The Author to Her Book
“The Author to Her Book” is a poem about motherhood, in a way. The speaker compares her book to a child, which she treats in a traditional, maternal way. She tries to clothe it, protect it, nurture it, wash its face, and the like. The speaker implies, in other words, that being a poet or an author is a lot like being a mother. This is a pretty radical move, especially considering the fact that the poem was written in an era when being a poet was a more manly activity. Strangely, there are no men in this poem, except near the end, which is where the speaker flat out says her book had no “father,” only a mother. Wow.
Questions About Women and Femininity
- Is the book a male or female? Do we have any way of knowing? Does it matter?
- How does the speaker feel about traditional female roles, like motherhood and parenting, for example?
- Does this poem give us any indication of what life may have been like for seventeenth-century American women?

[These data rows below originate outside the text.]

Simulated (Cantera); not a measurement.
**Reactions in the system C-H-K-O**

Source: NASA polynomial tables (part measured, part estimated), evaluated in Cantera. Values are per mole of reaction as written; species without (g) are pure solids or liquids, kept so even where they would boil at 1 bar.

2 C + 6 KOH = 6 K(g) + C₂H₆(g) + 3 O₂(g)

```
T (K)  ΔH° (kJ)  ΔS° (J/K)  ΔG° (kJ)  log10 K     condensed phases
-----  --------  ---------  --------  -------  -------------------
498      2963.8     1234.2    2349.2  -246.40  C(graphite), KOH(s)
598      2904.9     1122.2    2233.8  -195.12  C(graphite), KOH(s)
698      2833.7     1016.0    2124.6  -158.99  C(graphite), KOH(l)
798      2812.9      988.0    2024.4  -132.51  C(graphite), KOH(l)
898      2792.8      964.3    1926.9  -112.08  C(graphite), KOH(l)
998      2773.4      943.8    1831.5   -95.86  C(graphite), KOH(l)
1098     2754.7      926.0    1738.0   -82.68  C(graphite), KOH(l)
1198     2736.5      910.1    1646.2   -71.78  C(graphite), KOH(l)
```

- What do you make of the father’s absence? Does this make the female author’s “job” harder? Or does it indicate that this book is special because a woman was able to do it? What parts of the poem support your answer?
Chew on This
Guy stuff?! The care and nurture required to write and revise poetry is something that comes more naturally to woman than men. That’s the implication here, it seems.
This poem makes the powerful argument that women can write poetry just as well as men, even without their help. So there, fellas.